I have always defined myself, in part, by my place in my family. I am the fifth child in a family of nine siblings and the first daughter of two daughters. My sister is the eighth child in the family and we are separated by 7 years. Our parents were married at the close of WW2 and we grew up under the strong influence of the Catholic Church. Our parents remained married until my dad's death in 1996 so there were no step siblings or half siblings involved in my life.
My sibs shaped who I am in ways that I can only imagine. I know their impact on who I am today was huge and, frankly, they remain the most influential people in my life. They matter to me. Growing up, I counted on them for companionship, for guidance, for goofiness, for friendship. Who they are now and the struggles and joys of their lives today matter to me a great deal.
My sister, who shares my outlook on family, gave me this book for my birthday and I found it to be an absorbing read. Really, there were no surprises in it but it was enjoyable to read and to relate to the families referenced. The author, Jeffrey Kluger, grew up as the second child in a family of four boys (which later expanded to include two half siblings and a step sibling). His childhood seemed so much more tumultuous than mine but his observations and documentation of siblings, in general, are interesting to me. Chapters include discussions of birth order, how families change (the family I was born into is not the same family that my oldest brother, my youngest brother, or my sister, or any of my siblings were born into),
the presence and consequences of favoritism in families, siblings raising siblings, and the ties that bind siblings during the adult years.
I know my brothers and sister would agree that we were fortunate to have each other. There was support, comfort, and companionship in numbers. I know that there were times when we each "got lost in the shuffle" and I suspect that the sheer volume of noise and personalities overwhelmed me and at least some, if not all, of my sibs (not to mention the 'rents). It was easy to be overlooked and to stay quiet to avoid being seen when you didn't want to be seen. It was also easy to hide in the shadow of a sibling or to delight in the friendship of a sibling.

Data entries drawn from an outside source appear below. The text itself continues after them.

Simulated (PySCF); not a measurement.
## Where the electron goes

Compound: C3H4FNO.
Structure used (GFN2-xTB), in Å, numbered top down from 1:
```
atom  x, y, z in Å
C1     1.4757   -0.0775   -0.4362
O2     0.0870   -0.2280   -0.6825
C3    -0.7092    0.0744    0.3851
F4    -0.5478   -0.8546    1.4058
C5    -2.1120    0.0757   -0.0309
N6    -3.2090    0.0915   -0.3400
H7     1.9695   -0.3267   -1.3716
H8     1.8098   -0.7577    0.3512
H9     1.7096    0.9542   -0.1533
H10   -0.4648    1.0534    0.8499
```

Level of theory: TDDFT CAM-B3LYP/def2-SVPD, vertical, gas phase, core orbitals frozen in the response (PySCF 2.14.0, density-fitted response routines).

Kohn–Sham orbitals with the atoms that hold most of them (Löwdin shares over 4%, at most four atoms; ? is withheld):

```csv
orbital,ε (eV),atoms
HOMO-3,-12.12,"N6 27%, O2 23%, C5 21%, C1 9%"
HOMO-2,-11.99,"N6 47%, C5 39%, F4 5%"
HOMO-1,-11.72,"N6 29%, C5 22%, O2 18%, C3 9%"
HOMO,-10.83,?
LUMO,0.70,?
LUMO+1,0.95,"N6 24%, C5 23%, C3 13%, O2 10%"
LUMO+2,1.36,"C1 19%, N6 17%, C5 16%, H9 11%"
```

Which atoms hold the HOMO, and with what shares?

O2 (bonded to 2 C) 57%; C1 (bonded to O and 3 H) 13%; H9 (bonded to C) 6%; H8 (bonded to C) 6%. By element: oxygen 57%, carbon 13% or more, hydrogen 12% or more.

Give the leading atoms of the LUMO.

My siblings are the people who have known me the longest. They grew up with me, through little kidhood, adolescence, marriages, child rearing, and who will continue to stand with me at funerals until, sadly, there is only one standing. We watched each other make choices in life and play them out. I suspect one of the surprises of my later life might be the connections I continue to grow with my brothers and my sister.
As I noted, Mr. Kluger's book doesn't really hold new information for me. I've lived his book and maybe that's why I found it interesting. Maybe you will too.